Quorum and Manner of Acting. A majority of the Trustees then in office
shall constitute a quorum for the transaction of business. If at any meeting of
the Trustees there shall be less than a quorum present, a majority of those
present may adjourn the meeting from time to time until a quorum shall be
obtained. Notice of an adjourned meeting need not be given. The act of the
majority of the Trustees present at any meeting at which there is a quorum shall
be the act of the Trustees, except as may be otherwise specifically provided by
law or by the Declaration of Trust or by these By-Laws.
Removal of Trustees. Any Trustee may be removed with or without cause
by the holders by a vote of a majority of the outstanding Shares then entitled
to be cast in the election of Trustees. This Section 3 of Article IV of the
By-Laws is not subject to alteration or repeal by the Board of Trustees, subject
to the requirements of the Investment Company Act of 1940, as amended.
Committees
Executive Committee. The Trustees by vote of a majority of all the
Trustees may elect from their own number an Executive Committee to consist of
two (2) or more Trustees to hold office at the pleasure of the Trustees, which
shall have the power to conduct the current and ordinary business of the Trust
while the Trustees are not in session, including the purchase and sale of
securities and the designation of securities to be delivered upon redemption of
Shares of the Trust, and such other powers of the Trustees as the Trustees may,
from time to time, delegate to them except those powers by law, the Declaration
of Trust or these By-Laws they are prohibited from delegating.

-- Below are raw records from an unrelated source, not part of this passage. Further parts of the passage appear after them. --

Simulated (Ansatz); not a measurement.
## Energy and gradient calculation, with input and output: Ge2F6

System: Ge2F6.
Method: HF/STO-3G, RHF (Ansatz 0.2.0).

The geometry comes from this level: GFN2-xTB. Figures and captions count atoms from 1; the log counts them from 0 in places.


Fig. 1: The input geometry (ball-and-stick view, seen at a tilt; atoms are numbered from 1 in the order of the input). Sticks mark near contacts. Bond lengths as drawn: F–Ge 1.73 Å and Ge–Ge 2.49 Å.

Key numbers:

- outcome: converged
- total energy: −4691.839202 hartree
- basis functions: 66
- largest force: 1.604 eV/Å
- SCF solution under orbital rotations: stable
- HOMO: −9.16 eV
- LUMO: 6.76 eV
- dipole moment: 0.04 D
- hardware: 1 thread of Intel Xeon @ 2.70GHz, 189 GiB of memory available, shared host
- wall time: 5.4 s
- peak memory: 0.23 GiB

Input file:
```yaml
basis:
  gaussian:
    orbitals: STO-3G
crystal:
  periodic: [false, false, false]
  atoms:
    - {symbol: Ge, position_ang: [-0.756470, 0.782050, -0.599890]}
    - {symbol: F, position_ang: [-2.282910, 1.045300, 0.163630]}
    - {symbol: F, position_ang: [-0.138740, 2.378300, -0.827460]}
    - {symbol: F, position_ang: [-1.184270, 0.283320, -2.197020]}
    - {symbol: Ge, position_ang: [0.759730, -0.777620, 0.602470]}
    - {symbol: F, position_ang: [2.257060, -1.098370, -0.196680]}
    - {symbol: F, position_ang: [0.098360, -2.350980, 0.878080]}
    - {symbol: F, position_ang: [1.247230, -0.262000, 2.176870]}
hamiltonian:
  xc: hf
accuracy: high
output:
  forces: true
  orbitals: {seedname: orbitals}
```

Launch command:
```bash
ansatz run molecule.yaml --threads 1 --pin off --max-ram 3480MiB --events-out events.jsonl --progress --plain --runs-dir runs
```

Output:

Other Committees. The Trustees by vote of a majority of all the
Trustees may elect from their own number other Committees from time to time to
consist of one or more Trustees to hold office at the pleasure of the Trustees,
which shall have such power and duties as the Board of Trustees may, by
resolution, prescribe, subject to the same limitations as with respect to the
Executive Committee. The terms of membership on such Committees and the
termination or circumstances giving rise to the termination of such Committees
shall be determined by the Trustees. The Trustees may designate a chairman of
any such Committee. In the absence of such designation the Committee may elect
its own chairman.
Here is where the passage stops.